The mine had stone crushers, furnaces and boilers, all needing to be kept going with firewood. Miners and woodcutters lived in rudimentary huts or primitive camps; as the wood gave out, the cutters moved to the next lot of scrub. To avoid stoppages from lack of firewood, the mine kept a 20,000 tons stockpile. The boilers were needed for the chlorination method of gold extraction, as the gold was of unusual fineness when separated from the host ironstone. The fineness of the metal meant that a considerable amount was missed, but it was of exceptional purity.

A government school opened in 1884 and a Primitive Methodist church in 1887. The town was known officially as South Calliungal, a name that lasted until 1899. (North Calliungal, a few kilometres away, became Baree.) In 1890, with a population nearing 3500, Mount Morgan became a municipal borough, but the mine was outside the municipal boundary and none of its assets was rateable. This typified the relationship between mine and town: the mine avoided contributing to the civic good, its gold left Mount Morgan never to return, and Rockhampton and London (where D'Arcy took up residence) profited enormously. When the railway was extended from Kabra to Mount Morgan in 1898 - a project the mine had put off in the hope the Government would pay - the line ended on the far side of the Dee River for want of a bridge to the town and the mine. In ascending the Razorback Range the rack and pinion railway encountered grades of 1:16. A less steep deviation line was built in 1962.

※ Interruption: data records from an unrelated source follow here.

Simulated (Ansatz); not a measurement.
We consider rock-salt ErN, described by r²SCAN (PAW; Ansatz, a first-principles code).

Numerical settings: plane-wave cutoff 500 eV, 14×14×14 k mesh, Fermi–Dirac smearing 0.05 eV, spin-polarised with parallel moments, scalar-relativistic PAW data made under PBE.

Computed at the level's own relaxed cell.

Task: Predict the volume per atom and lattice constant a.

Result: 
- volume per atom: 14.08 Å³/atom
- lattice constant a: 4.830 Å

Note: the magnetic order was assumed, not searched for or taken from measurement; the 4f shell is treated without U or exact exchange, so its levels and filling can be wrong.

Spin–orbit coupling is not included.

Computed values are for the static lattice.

In 1903 systematic drilling began to prove the extent of the mount's copper ore. By 1905 high grade ore totalling 2.8 million tons had been proved, and Mount Morgan Gold Mining Co invested in mine development and smelters. Virtually on the eve of this decision, Mount Morgan was described in the Australian handbook, 1903:

The copper project initiated works further afield; a limestone mine at Marmon (1905) and iron ore extraction, for smelting flux, at Many Peaks, which was connected by rail to Mount Morgan in 1910. Quite soon there were mining accidents, including the loss of 12 lives in 1908. In 1912 there was a strike. The demand for copper during the war kept production buoyant, but 1926 saw another major strike and a fire in the mine. In 1927 the company went into liquidation.

It took a new company, Mount Morgan Ltd, new management (including the coming New Guard leader, Eric Campbell) and open-cut mining to re-establish mining and smelting. There was also company welfarism, a change from decades of corporate neglect. Efforts were made for the greening of the town, including an avenue of Jacarandas in 1939. Mount Morgan mine's chairman and managing director, Adam Boyd, believed in the welfare both of the mine and all those connected with it. He is remembered by Boyd Park, in which was later built a modern swimming pool. Water was the most symbolic of civilising facilities in Mount Morgan; for years townspeople competed with the mine for water, relying on rainwater tanks. In 1954 water bores from Fletcher Creek brought fairly reliable supply to all consumers, and it was only during the 1970s that more bores and an improved weir fully addressed water shortages. Lawns became a distinct probability, but the Dee River was polluted by acid mine drainage.

The Mount Morgan town council, for years hemmed in by its boundaries, merged with surrounding Calliungal Shire in 1931. The move was sensible, if only for securing reliable water supplies.

With the greening of Mount Morgan under way, the mine was taken over by Peko-Wallsend in 1968. Peko estimated that there were 8.5 million tons of lower grade copper ore, enough to last for ten years of continuous production. The last truck of ore was actually taken out of the mine crater (360 metres deep) in 1981. Among the proposals floated to keep mining going, tailings treatment was the most viable. Mount Morgan became a retirement and commuter township for Rockhampton residents, many of them attracted by lower house prices and the country town environment. The railway line to Mount Morgan was closed in 1987, 20 years after a railway locomotive depot (1912) was closed.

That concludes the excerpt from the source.